I'm giving this more thought than it deserves, obviously
Hey, it's Star Trek, and "The Motion Picture" at that. You can never give these things enough thought.

Keep in mind that we don't even know that V'ger is traveling at warp speed, at first. There's nothing to suggest that the Klingon encounter occurs at warp speed. Nor would its mission necessarily be facilitated by constant warp-speed travel. The only direct dialogue reference to V'ger's warp capability is when Sulu says "Starfleet reports forward velocity has slowed to sub-warp speed. We are three minutes from Earth's orbit." Indirectly it's suggested by Kirk's dialogue in the rec deck scene when he says it's 53.4 hours away from Earth. But V'ger could have gone to warp speed only when approaching Earth.

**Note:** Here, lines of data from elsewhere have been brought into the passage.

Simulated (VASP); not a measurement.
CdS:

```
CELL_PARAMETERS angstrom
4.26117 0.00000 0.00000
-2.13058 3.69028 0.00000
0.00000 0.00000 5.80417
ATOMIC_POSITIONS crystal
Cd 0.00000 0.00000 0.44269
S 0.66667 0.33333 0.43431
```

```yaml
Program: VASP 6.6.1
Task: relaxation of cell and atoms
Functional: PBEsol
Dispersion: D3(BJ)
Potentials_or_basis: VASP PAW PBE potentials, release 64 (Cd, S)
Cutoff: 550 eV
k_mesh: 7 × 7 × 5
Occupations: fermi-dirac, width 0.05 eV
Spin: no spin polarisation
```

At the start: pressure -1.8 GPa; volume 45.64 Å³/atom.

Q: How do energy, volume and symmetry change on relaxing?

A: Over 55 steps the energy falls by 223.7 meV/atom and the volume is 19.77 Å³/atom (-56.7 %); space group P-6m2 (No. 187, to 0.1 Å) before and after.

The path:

Well, I've always had the sense that V'Ger is "racing home" and has been doing so a while. While the fight between V'Ger and the Klingons may appear to be occurring at a sedate pace, at sub-light speeds, bear in mind that motion and velocity are relative things. There is no way to properly judge whether they are duking it out at sailing-ship speeds or caught in each other's warp bubbles (though I prefer the latter). Later on, the Enterprise is meant to penetrate V'Ger's warp bubble, meaning that both ships are at warp with respect to the surrounding spacetime fabric, but not at warp relative to themselves.
To close in on a particular thing you said there:
Nor would its mission necessarily be facilitated by constant warp-speed travel.
To quote our wonderful TMP-loving friend FcukTWOK:
V'ger likely analyzed the visible universe during its trip across the Milky Way via remote sensing. If it was still in contact with the Machine Planet during its voyage it could have employed some form of subspace VLBI (with a baseline maxing out at ~60,000ly) to vastly increase imaging resolution. Furthermore, the synthetic aperture effect caused by its motion through the galaxy would have boosted it even more. Applying assumptions of cosmological mediocrity and isotropy, there would have been absolutely no need for V'ger to have directly patterned extragalactic objects to generate a sufficiently isomorphic internal model of the global spacetime manifold for the machine to perceive that there was, indeed, something beyond it.
In other words, we can assume V'Ger has extraordinary data-gathering abilities, and not only would being at warp not impede those abilities, but it may even enhance them.
Yes, detection of a planetary body by occultation takes a long time to verify. But the AU-scale V'ger wouldn't necessarily be transparent to light, and could be presumed to be denser near its core. (And where is it stated that the core is smaller than our Moon?)
Although V'Ger would probably be denser nearer its core, where the central vessel is located, its core -- if defined by the vessel itself -- is considerably smaller than our moon.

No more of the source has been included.